Trump, Clinton look to widen leads in western state voting
WASHINGTON (AP) — Republican Donald Trump and Democrat Hillary Clinton fought to boost their delegate leads over party challengers for the presidential nomination Tuesday in primary election voting across three Western states as the world grappled with a new wave of bloody attacks in Europe.
Arizona and Utah feature contests for both parties, while Idaho Democrats hold presidential caucuses, all of which will determine if Democrat Bernie Sanders and Republicans Ted Cruz and John Kasich can blunt the growing sense of inevitability around both party front-runners.
But the nominating contests were largely an afterthought for much of the day as the leading White House hopefuls clashed over how to stop the spread of the Islamic State group. The organization claimed responsibility for a series of attacks in Brussels that left at least 34 dead and dozens more wounded.
Even before Tuesday's violence, foreign policy had emerged as a central theme ahead of the Western elections with candidates in both parties courting pro-Israel activists on Monday.

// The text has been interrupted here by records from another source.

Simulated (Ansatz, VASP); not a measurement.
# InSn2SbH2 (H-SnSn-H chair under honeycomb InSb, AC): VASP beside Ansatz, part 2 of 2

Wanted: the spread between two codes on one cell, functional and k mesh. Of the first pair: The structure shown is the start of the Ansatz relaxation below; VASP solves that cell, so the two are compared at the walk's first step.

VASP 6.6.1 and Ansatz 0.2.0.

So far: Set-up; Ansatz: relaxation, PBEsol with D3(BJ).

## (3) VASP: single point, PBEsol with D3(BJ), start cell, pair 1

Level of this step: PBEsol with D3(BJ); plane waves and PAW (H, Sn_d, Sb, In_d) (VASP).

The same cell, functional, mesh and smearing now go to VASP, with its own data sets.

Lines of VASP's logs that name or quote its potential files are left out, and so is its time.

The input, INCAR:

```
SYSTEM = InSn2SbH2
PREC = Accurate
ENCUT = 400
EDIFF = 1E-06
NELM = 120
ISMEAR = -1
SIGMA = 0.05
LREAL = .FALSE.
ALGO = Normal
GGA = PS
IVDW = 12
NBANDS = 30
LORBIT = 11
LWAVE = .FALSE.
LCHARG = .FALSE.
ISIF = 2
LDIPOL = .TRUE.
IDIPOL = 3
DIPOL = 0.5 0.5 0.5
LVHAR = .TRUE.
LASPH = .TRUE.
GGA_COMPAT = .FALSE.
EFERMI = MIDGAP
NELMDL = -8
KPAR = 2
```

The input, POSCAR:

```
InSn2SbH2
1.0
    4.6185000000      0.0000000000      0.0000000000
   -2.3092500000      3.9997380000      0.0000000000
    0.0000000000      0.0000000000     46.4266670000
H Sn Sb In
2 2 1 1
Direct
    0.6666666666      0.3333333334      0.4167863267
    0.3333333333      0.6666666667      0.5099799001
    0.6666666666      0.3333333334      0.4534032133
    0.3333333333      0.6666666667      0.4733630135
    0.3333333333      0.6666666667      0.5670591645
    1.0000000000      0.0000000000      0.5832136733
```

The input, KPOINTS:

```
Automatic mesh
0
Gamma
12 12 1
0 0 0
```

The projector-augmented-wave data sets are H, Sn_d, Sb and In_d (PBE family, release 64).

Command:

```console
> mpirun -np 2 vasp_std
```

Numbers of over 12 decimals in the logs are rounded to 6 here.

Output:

On Tuesday, Cruz said that it was time for law enforcement to "patrol and secure Muslim neighborhoods before they become radicalized," without providing more details.
The ultraconservative Texas senator, who is running behind Trump in the Republican contest, made the comment in a statement his campaign released following the bombings in Brussels.
In separate interviews on CNN, Trump supported Cruz's proposal for increased surveillance in Muslim neighborhoods in the U.S., while Kasich opposed it.
Clinton as well as Trump's Republican rivals questioned whether the billionaire businessman has the temperament and readiness to serve as commander in chief, and condemned the Republican front-runner's calls to diminish U.S. involvement with NATO.
"This is a time for us to reaffirm our solidarity with our European friends and allies, individually and through NATO," Clinton declared on NBC's "Today," insisting that the U.S. must intensify efforts to prevent terrorism in conjunction with its allies. "We've got to be absolutely strong and smart and steady in how we respond."
Cruz seized on Trump's foreign policy inexperience while declaring that the U.S. is at war with the Islamic State group.
"He doesn't have the minimal knowledge one would expect from a staffer at the State Department, much less from the commander in chief," the Texas senator told reporters. "The stakes are too high for learning on the job."
Trump vowed to defeat the Islamic State, and he renewed his proposal for temporarily barring Muslims from entering the country in addition to refusing entry to Syrian refugees fleeing their war-torn nation.
"We're having a problem with Muslims coming into the country," Trump said on CNN. "The reason I'm leading on the Republican side by a lot ... is that I'm very, very strong on borders."
Trump's brash tone has turned off some Republican voters in heavily Mormon Utah, where preference polls suggest that Cruz has a chance to claim more than 50 percent of the caucus vote — and with it, all of Utah's 40 delegates. If Cruz fails to exceed 50 percent, the delegates would be awarded proportionally based on each candidate's vote total.
Kasich hopes to play spoiler in Utah, a state that prizes civility and religion. A week ago, the Ohio governor claimed a victory in his home state, his first and only win of the primary season. But Mitt Romney, a Mormon and the Republicans' 2012 presidential nominee, is telling his fellow Utah voters in a recorded phone message that Cruz "is the only Republican candidate who can defeat Donald Trump."
Trump appears to be in a stronger position in Arizona, which will award all of its 58 delegates to whichever candidate wins the most votes.
Anti-Trump Republicans are running out of time to prevent the billionaire businessman from securing the 1,237 delegates needed to claim the nomination. In primary voting and caucuses so far, Trump has 680 delegates, Cruz has 424 and Kasich has 143.
With more than half of all delegates already awarded during the first seven weeks of primary voting, Trump's challengers' best, and perhaps only, hope lies with denying him a delegate majority and forcing a contested national convention in July.
"This is going to the convention," Kasich said on CNN.
On the Democratic side, Clinton's advantage is even greater.
The former secretary of state is coming off last week's five-state sweep of Sanders, who remains popular among his party's most liberal voters but needs to improve his performance if he expects to stay relevant. The Vermont senator, now trailing Clinton by more than 300 pledged delegates, has targeted Tuesday's races as the start of a comeback tour.
The former first lady has 1,163 delegates to Sanders' 844, based on primaries and caucuses. It takes 2,383 delegates to win the nomination.